IT leaders must do more to reduce carbon footprint
New research by Brother UK highlights the significant scope that exists for IT leaders to help organisations shrink their carbon footprint, cut energy use and reduce the amount of waste that goes to landfill. Its survey of 500 IT leaders shows that only half currently recycle waste (51%), only 43% use, refurbish or recycle hardware and less than one third (32%) choose energy-efficient tech and IT solutions. More than four in five (83%) say that operating more sustainably is a key part of their plans. Other priorities include delivering new cost efficiencies (87%), enhancing security (87%) and building resilience (84%). Liam Fitzgerald, Head of Distribution and Reseller Sales at Brother UK, said: “The findings show that enhancing sustainability will be high on the agenda for IT leads when it comes to purchasing decisions, from the products they buy and how they procure them to the green initiatives they can access. This presents resellers with a significant opportunity to provide added value to customer relationships, by understanding where they can cut the amount of waste they produce and the amount of energy their equipment consumes.”
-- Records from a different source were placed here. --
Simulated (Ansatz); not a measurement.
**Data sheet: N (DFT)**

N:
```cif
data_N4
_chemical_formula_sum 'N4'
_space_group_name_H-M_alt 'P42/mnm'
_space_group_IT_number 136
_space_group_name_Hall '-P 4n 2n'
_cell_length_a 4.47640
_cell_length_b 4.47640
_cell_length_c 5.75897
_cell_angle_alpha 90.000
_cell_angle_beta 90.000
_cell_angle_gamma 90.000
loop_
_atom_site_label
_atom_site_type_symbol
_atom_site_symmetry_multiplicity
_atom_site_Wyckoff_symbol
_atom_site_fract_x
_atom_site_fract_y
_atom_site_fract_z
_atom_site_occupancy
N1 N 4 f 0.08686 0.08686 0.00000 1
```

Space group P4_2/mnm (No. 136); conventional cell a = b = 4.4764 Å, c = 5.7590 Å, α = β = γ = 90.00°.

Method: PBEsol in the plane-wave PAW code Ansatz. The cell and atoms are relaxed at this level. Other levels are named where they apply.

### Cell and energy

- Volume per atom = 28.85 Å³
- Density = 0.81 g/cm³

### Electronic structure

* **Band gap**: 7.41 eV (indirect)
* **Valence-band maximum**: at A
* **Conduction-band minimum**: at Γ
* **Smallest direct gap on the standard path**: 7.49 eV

IT channel leaders optimistic about supply chain sustainability
More than four out of five UK IT channel leaders (84%) are optimistic about adopting more eco-friendly processes throughout their supply chains, reveals a new report from channel services provider Agilitas IT Solutions. The latest instalment of the company’s CONNECT – Voice of the Channel insight campaign, CONNECT for a Sustainable Future, highlights how changing business models and investing in sustainability can help channel firms survive and thrive. In fact, when asked to identify in which areas of their organisation they are implementing change in order to build resilience, 45% of respondents stated they had already begun driving their sustainability and circular economy efforts, with a further 40% committed to introducing them in the future. Agilitas found that ‘born in the cloud’ providers were most likely (41%) to invest to improve their sustainability credentials, followed by distributors (40%) and security firms (38%), and that smaller, more agile companies are mobilising sustainability initiatives fastest.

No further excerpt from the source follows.